It is November 2022, and Reykjavik is overrun with tourists and festivalgoers. Nation of Language, too, are in town for Iceland Airwaves. Over two decades, the Airwaves festival has developed into a hybrid situation—a major winter attraction in Iceland and a showcase for local talent, but also an event that can garner higher-tier indie names like Fleet Foxes or Flaming Lips as headliners. This year is a semi-tentative postpandemic toe back in the water, and amidst the smaller-than-usual lineup and pivot back toward a discovery-oriented format, the rising Nation of Language are one of the big international names anchoring the fest.

On the festival’s opening day, Nation of Language frontman/mastermind Ian Devaney and I are sitting across from each other in a courtyard, wondering exactly how in the fuck we ended up in Iceland together.

Every music journalist has heard the phrase “You should check out my friend’s band, I think you’d like them” a million times. Unless they are particularly bright-eyed optimists, most of them have met these words with dread, knowing that the night will typically end with the journalist making a dire attempt to feign positivity to their soon-to-be ex-friend with terrible taste. But when someone said this to me six years ago about a then-very-unknown Nation of Language, the result was far from the usual.

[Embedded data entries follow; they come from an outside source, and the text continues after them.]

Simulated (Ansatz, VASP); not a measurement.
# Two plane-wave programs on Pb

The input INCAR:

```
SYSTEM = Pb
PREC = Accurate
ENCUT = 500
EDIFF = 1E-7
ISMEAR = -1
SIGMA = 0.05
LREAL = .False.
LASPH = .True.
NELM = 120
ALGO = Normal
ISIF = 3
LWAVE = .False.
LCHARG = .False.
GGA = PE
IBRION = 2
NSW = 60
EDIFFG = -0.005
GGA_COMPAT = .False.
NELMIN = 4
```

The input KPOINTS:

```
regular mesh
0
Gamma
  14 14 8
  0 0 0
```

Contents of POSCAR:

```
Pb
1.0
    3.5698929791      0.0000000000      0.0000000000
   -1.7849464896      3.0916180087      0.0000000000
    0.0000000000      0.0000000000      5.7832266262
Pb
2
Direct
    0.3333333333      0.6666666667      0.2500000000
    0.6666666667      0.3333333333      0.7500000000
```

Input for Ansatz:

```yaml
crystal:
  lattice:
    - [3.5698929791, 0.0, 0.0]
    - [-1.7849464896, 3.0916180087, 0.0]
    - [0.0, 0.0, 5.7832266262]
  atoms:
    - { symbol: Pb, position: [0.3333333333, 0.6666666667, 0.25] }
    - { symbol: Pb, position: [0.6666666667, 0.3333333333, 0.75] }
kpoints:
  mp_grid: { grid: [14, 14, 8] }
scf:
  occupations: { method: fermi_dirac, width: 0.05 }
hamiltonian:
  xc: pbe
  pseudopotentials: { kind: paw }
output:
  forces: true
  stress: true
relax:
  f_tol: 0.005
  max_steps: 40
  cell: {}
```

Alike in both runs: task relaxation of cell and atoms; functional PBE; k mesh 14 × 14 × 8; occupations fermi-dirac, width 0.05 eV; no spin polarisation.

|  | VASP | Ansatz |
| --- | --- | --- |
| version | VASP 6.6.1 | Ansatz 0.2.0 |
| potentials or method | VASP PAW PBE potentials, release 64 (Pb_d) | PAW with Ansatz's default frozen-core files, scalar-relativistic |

The first time I saw Nation of Language, they were playing to maybe 20 people in a small Manhattan club. I was blown away. By 2017, there had already been several cycles of ’80s revivalism. On paper, Nation of Language’s synth-pop could’ve been passe a few times over, but this didn’t sound like the typical retro fetish. Sure, it helped if you already liked new wave—they collided the best parts of that tradition, at times sounding like a darker Human League, a more visceral OMD, or New Order with bolder vocal melodies. Yet in that Manhattan basement, hearing them rip through their first singles, “What Does the Normal Man Feel?” and “I’ve Thought About Chicago,” time was collapsing. In the 21st century, there have been countless nameless bands that effectively scratched an itch just by faithfully re-creating this or that sound of the past. But every song I heard that night felt like a refraction, nostalgia not as indulgence but as a lens. A genre that was always characterized by its wistfulness and melancholy was now wielded by this trio as some layered deconstruction of our own modern drift.